The probability of having exactly k objects of Type A, for max(0, r - (N-n)) <= k <= min(r, n) is

P(X = k) = C(n, k)*C(N-n, r-k) / C(N, r) .

The average (or mean) number of objects of Type A in the sample of size r is given by

E[X] = r*(n / N).

The variance of the number of objects of Type A in the sample is given by

Var(X) = r*(n / N) * (N - n) / N * (N - r) / (N -1).

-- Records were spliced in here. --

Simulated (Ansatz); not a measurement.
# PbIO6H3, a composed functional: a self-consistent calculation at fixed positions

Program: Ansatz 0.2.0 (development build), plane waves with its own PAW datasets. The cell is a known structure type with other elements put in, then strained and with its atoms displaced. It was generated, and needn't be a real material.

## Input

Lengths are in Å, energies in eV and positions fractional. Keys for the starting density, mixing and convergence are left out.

There are no closed-form formulas for the cumulative probability P(X <= k) or for computing probabilities such as P(j <= X <= k).

Using the HYPGEOM Program

The HYPGEOM program can be used to compute probabilites such as P(j <= X <= k), P(X = k), and P(X <= k). To execute the program, we enter the values of N, n, r and the lower and upper bounds of j and k. (Enter the same value k for both the lower and upper bound to compute a pdf value P(X = k).) The program also asks if you want a complete distribution to be entered into the STAT Edit screen. If so, then enter 1. If not, then enter 0. The program then displays P(j <= X <= k) along with the average value and standard deviation.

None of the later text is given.